Emo Nite
Doors Open: 8:00 PM
ADVANCED: $18.00
DAY OF: $23.00
TICKET SALE DATES
ADVANCED Public Onsale: August 9, 2024 11:00 AM to October 25, 2024 12:00 AM
DAY OF Public Onsale: October 25, 2024 12:00 AM to October 26, 2024 1:00 AM
This is a 18 and over event with standing room only
17 and under admitted with a parent or guardian
$1 per ticket transaction sponsors Emo Nite Gives A F*ck. Donations are allocated for worthwhile organizations focusing on Mental Health, Harm Reduction, Children & Families, Poverty & Homelessness, Disenfranchised Communities and Terminal Illness
Since they threw their first party at an East L.A. dive bar, Morgan Freed and T.J. Petracca, and a dedicated crew of regular attendees, built Emo Nite into a phenomenon. Top-tier emo artists, old and new, curate playlists and perform, with guest lists boasting members of blink-182, All Time Low, Dashboard Confessional, The Maine, and Good Charlotte. Scene-friendly pop culture mavericks often participate, like past attendees Post Malone, Demi Lovato, Machine Gun Kelly, and Skrillex.

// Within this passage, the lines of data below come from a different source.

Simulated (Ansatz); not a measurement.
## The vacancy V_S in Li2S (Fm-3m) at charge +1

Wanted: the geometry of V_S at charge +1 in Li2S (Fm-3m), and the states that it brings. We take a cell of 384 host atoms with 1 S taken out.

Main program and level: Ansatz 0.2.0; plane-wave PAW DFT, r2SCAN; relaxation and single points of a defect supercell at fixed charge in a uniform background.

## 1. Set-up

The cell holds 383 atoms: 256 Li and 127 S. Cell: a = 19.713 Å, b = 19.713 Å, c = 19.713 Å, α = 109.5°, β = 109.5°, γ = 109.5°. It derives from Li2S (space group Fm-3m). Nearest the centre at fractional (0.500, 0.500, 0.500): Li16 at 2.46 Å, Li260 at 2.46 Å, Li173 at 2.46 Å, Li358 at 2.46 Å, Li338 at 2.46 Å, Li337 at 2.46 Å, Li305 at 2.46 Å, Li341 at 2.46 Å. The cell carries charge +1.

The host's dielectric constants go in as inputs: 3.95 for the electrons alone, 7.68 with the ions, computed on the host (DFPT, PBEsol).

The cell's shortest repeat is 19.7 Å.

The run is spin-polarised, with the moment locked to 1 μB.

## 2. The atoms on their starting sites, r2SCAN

Somehow on its journey from a melodic post-hardcore subgenre, built on earnest emotional expression, to a mainstream moniker assigned to anything remotely angsty, “emo” became a dirty word. Despite the positive impact ushered in by waves of bands, from the crucial “Revolution Summer” and Sunny Day Real Estate through Taking Back Sunday and My Chemical Romance, accepting “emo” as a dismissive designation or identity invited polite embarrassment and even scorn.
But Freed and Petracca grew up loving the music associated with emo and the people like them who similarly embraced outsider art and subculture, regardless of changing fashions or pretentious snobbery. Petracca told The New Yorker the idea behind the first Emo Nite celebration was to center a happy, communal experience on the music they once listened to when they were upset and alone.
As emo reenters popular culture with a blend of adoring nostalgia and optimistic forward- thinking, Emo Nite remains an authentic space to celebrate diversity, experience passionate catharsis, and champion authentic expression. Emo Nite isn’t a band or a DJ crew. It’s an idea, one as simple as the urge to throw a party for a beloved style of music. Often imitated but never truly duplicated, Emo Nite’s founders and supporters are fond of saying, “If you don’t see the grave, it ain’t our rave.”
The co-founders continue to look ahead. “Emo Nite definitely impacted culture,” Freed notes. “But we have no plans to stop changing the way we view the evolution and expansion of the genre.”